Okay, I have done some research.
- Select location of Hyper-V VMs used by Docker for Windows · Issue #9557 · docker/for-win · GitHub
- Select location of Hyper-V VMs used by Docker for Windows · Issue #41694 · moby/moby · GitHub
It looks these images contain the kernels for containers when the “isolation” setting is “hyperv”. All of them are virtually 10GB but occupy much less space on the filesystem. According to my observation there is always at least one vmrs
file. I am not sure what that belongs to but I can’t delete it becuse it is always used.

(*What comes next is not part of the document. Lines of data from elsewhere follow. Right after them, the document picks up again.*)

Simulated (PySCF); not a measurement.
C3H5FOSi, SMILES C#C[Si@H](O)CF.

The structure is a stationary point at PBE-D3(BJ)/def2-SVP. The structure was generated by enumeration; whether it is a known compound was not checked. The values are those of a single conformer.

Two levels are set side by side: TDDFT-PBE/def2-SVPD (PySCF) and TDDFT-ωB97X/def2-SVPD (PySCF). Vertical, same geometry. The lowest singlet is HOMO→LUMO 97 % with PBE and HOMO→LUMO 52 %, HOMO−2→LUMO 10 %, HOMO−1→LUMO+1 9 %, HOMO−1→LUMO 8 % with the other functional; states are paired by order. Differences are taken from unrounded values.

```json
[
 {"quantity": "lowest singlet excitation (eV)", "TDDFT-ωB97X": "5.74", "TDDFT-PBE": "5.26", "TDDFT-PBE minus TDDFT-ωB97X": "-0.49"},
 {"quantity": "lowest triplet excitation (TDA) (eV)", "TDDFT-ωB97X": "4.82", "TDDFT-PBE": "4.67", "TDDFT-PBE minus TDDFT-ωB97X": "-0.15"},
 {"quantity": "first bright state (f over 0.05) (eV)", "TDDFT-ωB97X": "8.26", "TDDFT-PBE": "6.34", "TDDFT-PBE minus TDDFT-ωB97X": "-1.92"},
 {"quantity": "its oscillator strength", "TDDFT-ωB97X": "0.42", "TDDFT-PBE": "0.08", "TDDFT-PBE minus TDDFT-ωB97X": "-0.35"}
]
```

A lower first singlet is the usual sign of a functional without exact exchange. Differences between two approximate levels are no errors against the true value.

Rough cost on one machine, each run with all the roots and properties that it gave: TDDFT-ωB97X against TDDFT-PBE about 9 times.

When I run my first Windows container with the hyperv isolation method, the first vhdx is created to store some required files for the Windows container which can have a different kernel than the host OS. It also creates an other vhdx which seem to be the the container’s filesystem or some kind of temporary filesystem since it exist only while the container is running, Windows containers have stricter kernel requirements. This is what the hyperv isolation method for.
When I restart Windows and run a new container, it creates an other vhdx file plus one file for the container. It looks like every time I restart Windows, Hyper-V forgets the previously created VHDX.
I could delete each VHDX file but not the VMRS files. I had to restart Windows again to be able to remove those files except of course the one that is always there. The only prolem was thet Docker could not create my container until the next restart when the new vhdx file could be created.
I don’t know how you changed the data directory for Docker but this directory is not managed by Docker directly. I guess it ismanaged by Hyper-V. If you read the issues I linked above, you can see that TBBle wrote:
I suspect it’s not possible to change its location through configuration, as it’s hard-coded to
%PROGRAMDATA%\Microsoft\Windows\Hyper-V\Container Utility VM
inside vmcompute.exe.
and the “process” isolation method might not work for you.
I would say that if you don’t have any data inside the containers, delete all of the containers, delete the VHDX files in the “Container Utility VM” folder, restart Windows, delete the “VMRS” files, restart Windows again and try to rerun your containers.
Do it only if you take the risk. It worked for me but our environments are obviously different.